Avlon: Time for Pelosi to Step Down
At the Daily Beast, John Avlon writes:
It’s time to look at Pelosi without tears. She was always an awkward choice to be party leader because she embodies the elite “San Francisco Democrat” stereotype that Republicans have been successfully running against for more than a generation.
Even in the wake of the triumphant 2006 Democratic sweep of Congress, the Gallup poll found that only 34 percent of independent voters, and 39 percent of centrists had a positive impression of Pelosi—and this under-water number was a high point.
In August of 2008—at the height of Obama-mania—Pelosi sold just 2,737 copies of her book Know Your Power in its first week of release (by comparison, George W. Bush sold 220,000 books in its first day). Upon achieving unified control of Washington that fall, Pelosi led congressional Democrats to misinterpret the 2008 elections as an ideological mandate and proceeded to over-reach, provoking this year’s broad backlash.
Before the midterms, Pelosi’s favorability among independent voters was down to 21 percent. Rasmussen measured Pelosi’s polarization by finding that only 16 percent of Americans have a “very favorable” rating of her while 52 percent have a “very unfavorably rating”—she is broadly and deeply unpopular, with a narrow base of support.

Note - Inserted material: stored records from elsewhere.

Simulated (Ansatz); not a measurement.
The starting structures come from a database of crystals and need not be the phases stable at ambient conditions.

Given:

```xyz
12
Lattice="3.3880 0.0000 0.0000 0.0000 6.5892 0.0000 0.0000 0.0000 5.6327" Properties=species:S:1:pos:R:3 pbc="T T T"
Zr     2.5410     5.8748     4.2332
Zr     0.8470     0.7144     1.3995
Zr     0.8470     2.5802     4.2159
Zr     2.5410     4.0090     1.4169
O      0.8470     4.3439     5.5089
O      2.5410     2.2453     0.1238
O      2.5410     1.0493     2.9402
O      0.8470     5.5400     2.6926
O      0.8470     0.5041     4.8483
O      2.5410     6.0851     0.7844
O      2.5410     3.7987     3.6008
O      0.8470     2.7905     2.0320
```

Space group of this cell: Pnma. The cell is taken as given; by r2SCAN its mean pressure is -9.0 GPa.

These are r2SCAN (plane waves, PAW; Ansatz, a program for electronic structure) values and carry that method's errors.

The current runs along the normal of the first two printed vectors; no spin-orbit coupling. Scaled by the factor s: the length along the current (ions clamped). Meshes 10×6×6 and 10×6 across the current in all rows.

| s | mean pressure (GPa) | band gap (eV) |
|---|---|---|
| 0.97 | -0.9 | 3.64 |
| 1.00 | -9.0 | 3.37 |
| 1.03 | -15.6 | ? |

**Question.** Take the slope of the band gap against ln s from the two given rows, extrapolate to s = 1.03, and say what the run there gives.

Pelosi was a national negative factor in this year’s campaign—the GOP ran an astounding 161,203 ads attacking her in 2010, costing an estimated $65 million, according to a new study commissioned by CNN. This isn’t a sign that Republicans are “scared” of Nancy Pelosi, as some might try to spin—it’s evidence that the GOP wants to run against her. It’s worth considering that the most anti-Pelosi ads ran in the purple state of Pennsylvania, where five House Democrats went down to defeat. She has a demonstrated capacity to alienate the swing voters who decide elections.
All this is suicide for a party that wants to regain the majority and help re-elect its president.